In a Big Brother Ruling, NLRB Says Workers Can Be Banned from Interacting Outside the Workplace

8-11-05,10:18am



Aug. 5—In a slap in the face to America’s workers, the Republican-dominated National Labor Relations Board (NLRB) ruled employers can ban off-duty interaction among co-workers—a clear attack on an individual’s right to freedom of association, speech and privacy, according to American Rights at Work, a nonprofit group advocating to restore workers’ freedom to form unions.

The June 7 decision came in the case of Guardsmark, a national security firm that imposed a rule directing employees not to “fraternize on duty or off duty, date or become overly friendly with the client’s employees or with co-employees.” In September 2003, workers filed unfair labor practice charges against Guardsmark, saying the company’s rules inhibited its employees’ rights under federal labor law to form, join or assist unions. Federal labor law allows employers to ban association among co-workers during work hours, but Guardsmark’s regulations banned off-duty association of co-workers as well.

“The NLRB gives employers the green light to invade our privacy and chip away at our most basic rights in the workplace,” says David Bonior, chairman of American Rights at Work.

The Republican majority of the board argued workers likely would interpret the rule as merely a ban on dating, not a prohibition of the association among co-workers protected by the law. But the dissenting member, Democratic-appointee Wilma Liebman, said because the rule already specifies dating, workers logically would understand fraternization to mean something else, such as their freedom to associate and form unions. Bush NLRB Decision Latest in Series of Attacks on Workers’ Basic Rights The Guardsmark decision is the latest in a series of NLRB rulings that restrict workers’ freedom to form unions. Last November, in a partisan 3–2 vote, the board effectively eliminated the right of temporary agency workers to form unions by ruling that temporary agency workers cannot be included in a bargaining unit with permanent employees unless both the temporary agency and the client’s employer consent and the permanent employer consents.

That decision showed the “onerous climate in which the board is increasingly siding with employers over workers and denying workers their federally protected rights to form unions,” said AFL-CIO President John Sweeney.

In July 2004, the board ruled graduate assistants are students, not employees, and not entitled to the protections of federal labor law.
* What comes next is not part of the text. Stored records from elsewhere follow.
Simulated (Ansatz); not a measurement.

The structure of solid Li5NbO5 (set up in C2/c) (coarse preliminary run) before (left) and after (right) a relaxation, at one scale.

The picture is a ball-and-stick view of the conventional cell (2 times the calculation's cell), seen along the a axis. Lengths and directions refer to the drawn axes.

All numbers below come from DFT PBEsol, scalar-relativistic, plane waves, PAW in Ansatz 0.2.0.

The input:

“No flawed labor board decision can erase the fact that the freedom to form unions is a fundamental human right. When the government takes away federally sanctioned avenues to form unions, America’s workers will organize nonetheless,” Sweeney said.

The fallout from that decision already has begun. New York University (NYU) officials announced Aug. 5 they would no longer recognize UAW Local 2110 as the bargaining representative for about 1,000 graduate assistants when the current contract expires Aug. 31. NYU was the first private university to recognize a union for graduate assistants.